Although growth in real terms slowed down from the 4.1% recorded in the previous quarter, seasonally adjusted rate of growth ran slightly above the 3.6% recorded in the final quarter of 2018.

Seasonally adjusted quarter-on-quarter growth was 0.8%, data from the Statistics Office (SURS) show.

Contrary to expectations by analysts, the slowdown was not provoked by external demand as the growth of exports gathered pace compared to the previous two quarters, but rather by a slowdown in domestic expenditure.

Domestic expenditure grew by 1.8% year-on-year in the first quarter, the lowest rate of growth in at least three years, with the biggest impact coming from a 1.3% decline in gross capital formation, SURS official Romana Korenič told reporters in Ljubljana on Friday.

Changes in inventories had a markedly negative impact on GDP growth, as much as 2.1 percentage points.

Gross fixed capital formation increased by 9.3%, which is on a par with the previous quarters. Construction investment expanded by as much as 18.1% but investment in machinery and equipment slowed down to 4%.
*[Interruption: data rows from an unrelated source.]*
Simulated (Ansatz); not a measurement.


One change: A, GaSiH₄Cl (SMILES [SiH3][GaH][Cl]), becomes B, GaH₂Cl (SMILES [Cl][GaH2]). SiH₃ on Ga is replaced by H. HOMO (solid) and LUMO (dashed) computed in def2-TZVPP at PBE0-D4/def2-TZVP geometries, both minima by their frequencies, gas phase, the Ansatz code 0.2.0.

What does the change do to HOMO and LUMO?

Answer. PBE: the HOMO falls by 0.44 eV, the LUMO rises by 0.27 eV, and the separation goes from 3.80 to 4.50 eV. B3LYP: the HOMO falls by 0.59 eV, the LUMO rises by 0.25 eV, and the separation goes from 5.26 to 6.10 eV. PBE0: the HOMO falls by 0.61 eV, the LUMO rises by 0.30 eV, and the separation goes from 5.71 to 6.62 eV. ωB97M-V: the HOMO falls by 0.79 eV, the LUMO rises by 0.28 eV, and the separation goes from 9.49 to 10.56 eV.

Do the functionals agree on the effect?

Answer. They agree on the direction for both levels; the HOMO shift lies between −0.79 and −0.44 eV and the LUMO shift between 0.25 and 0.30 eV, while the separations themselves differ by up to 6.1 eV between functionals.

Businesses reduced inventories by 2.1%, the reason for which is not clear yet. Korenič said a potential reason could be a drop in orders, although business sentiment data or export growth do not suggest that.

Domestic expenditure was thus fuelled only by final consumption expenditure, which grew by 2.9%, a somewhat higher rate than in the previous three quarters.

Driven mainly by an increase in public sector pay at the beginning of the year, government final consumption rose by 3.6%, whereas household consumption increased by 2.6%, however Korenič said that the latter contributed more to the final consumption growth than government spending.

The statisticians noted a slowdown in household expenditure for durable goods, in particular cars. However, daily purchases of goods such as food, beverages, fuel and some types of services increased.

After a somewhat lower growth of exports in the third and fourth quarters of last year (5.4% and 6.8%), exports expanded by 7.6% year-on-year in the first quarter.

Imports increased at a slower pace (6.4%), which resulted in high external trade surplus. This time it contributed 1.6 percentage points to GDP growth.

Employment keeps increasing but with signs of a moderation. The number of people in work in the first quarter rose by 2.6% year-on-year to 1,026,547.

Half of the new jobs were created in manufacturing and construction, with livelier hiring also observed in transport, trade, and professional, scientific and technical activities.

Running at 3.2%, growth in real terms was the slowest since the final quarter of 2016 when it ran at 3%.